Re: Snapshot related assert failure on skink - Mailing list pgsql-hackers

From Heikki Linnakangas
Subject Re: Snapshot related assert failure on skink
Date
Msg-id 76bcbe27-4408-4f01-8623-4a6eff782312@iki.fi
Whole thread Raw
In response to Re: Snapshot related assert failure on skink  (Tomas Vondra <tomas@vondra.me>)
Responses Re: Snapshot related assert failure on skink
List pgsql-hackers
On 24/03/2025 16:56, Tomas Vondra wrote:
> 
> 
> On 3/23/25 17:43, Heikki Linnakangas wrote:
>> On 21/03/2025 17:16, Andres Freund wrote:
>>> Am I right in understanding that the only scenario (when in
>>> STANDBY_SNAPSHOT_READY), where ExpireOldKnownAssignedTransactionIds()
>>> would
>>> "legally" remove a transaction, rather than the commit / abort records
>>> doing
>>> so, is if the primary crash-restarted while transactions were ongoing?
>>>
>>> Those transactions won't have a commit/abort records and thus won't
>>> trigger
>>> ExpireTreeKnownAssignedTransactionIds(), which otherwise would have
>>> updated
>>> ->xactCompletionCount?
>>
>> Correct.
>>
>>> When writing the snapshot caching patch, I tried to make sure that all
>>> the
>>> places that maintain ->latestCompletedXid also update
>>> ->xactCompletionCount. Afaict that's still the case. Which, I think,
>>> means
>>> that we're also missing calls to MaintainLatestCompletedXidRecovery()?
>>
>> Yep, I was just looking at that too.
>>
>>> If latestCompletedXid is incorrect visibility determinations end up
>>> wrong...
>>
>> I think it happens to work, because the transactions are effectively
>> aborted. latestCompletedXid is used to initialize xmax in
>> GetSnapshotData. If, for example, latestCompletedXid is incorrectly set
>> to 1000 even though XID 1001 already aborted, a snapshot with xmax=1000
>> still correctly considers XID 1001 as "not visible". As soon as a
>> transaction commits, latestCompletedXid is fixed.
>>
>> AFAICS we could skip updating latestCompletedXid on aborts altogether
>> and rename it to latestCommittedXid. But it's hardly worth optimizing
>> for aborts.
>>
>> For the same reason, I believe the assertion failure we're discussing
>> here is also harmless. Even though the reused snapshot has a smaller
>> xmin than expected, all those transactions aborted and are thus not
>> visible anyway.
>>
>> In any case, let's be tidy and fix both latestCompletedXid and
>> xactCompletionCount.
>>
> 
> Thanks for looking into this and pushing the fix.
> 
> Would it make sense to add a comment documenting this reasoning about
> not handling aborts? Otherwise someone will get to rediscover this in
> the future ...

Well, we're currently _not_ relying on the reasoning about aborts not 
changing visibility. So it's not like someone will forget the reasoning 
and have a bug as a result. I guess someone could rediscover that 
reasoning and think that they can skip advancing those counters on 
aborts as an optimization, re-introducing the assertion failure. But I 
believe that was not why we had this bug, it was just a simple omission.
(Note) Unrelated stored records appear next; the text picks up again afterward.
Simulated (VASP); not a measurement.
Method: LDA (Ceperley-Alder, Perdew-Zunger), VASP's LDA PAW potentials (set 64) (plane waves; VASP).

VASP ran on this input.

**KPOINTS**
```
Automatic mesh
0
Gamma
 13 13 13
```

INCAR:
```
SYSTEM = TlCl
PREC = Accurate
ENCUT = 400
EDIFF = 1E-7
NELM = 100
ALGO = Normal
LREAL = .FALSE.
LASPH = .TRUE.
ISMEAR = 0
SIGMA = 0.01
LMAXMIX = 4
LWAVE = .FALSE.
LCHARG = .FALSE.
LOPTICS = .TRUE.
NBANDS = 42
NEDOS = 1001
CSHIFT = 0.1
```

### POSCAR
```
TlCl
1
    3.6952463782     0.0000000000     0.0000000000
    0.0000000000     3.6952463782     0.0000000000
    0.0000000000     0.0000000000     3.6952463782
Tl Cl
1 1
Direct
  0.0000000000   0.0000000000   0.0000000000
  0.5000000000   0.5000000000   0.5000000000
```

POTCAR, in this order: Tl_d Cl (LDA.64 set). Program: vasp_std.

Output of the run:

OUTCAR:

So the comment would look like this:

"In principle, we would not need to advance xactCompletionCount and 
latestCompletedXid because aborting transactions don't change 
visibility. But that could make xmin within a transaction go backwards, 
if a snapshot with an older xmin but same xactCompletionCount is reused, 
triggering the assertion in GetSnapshotDataReuse()."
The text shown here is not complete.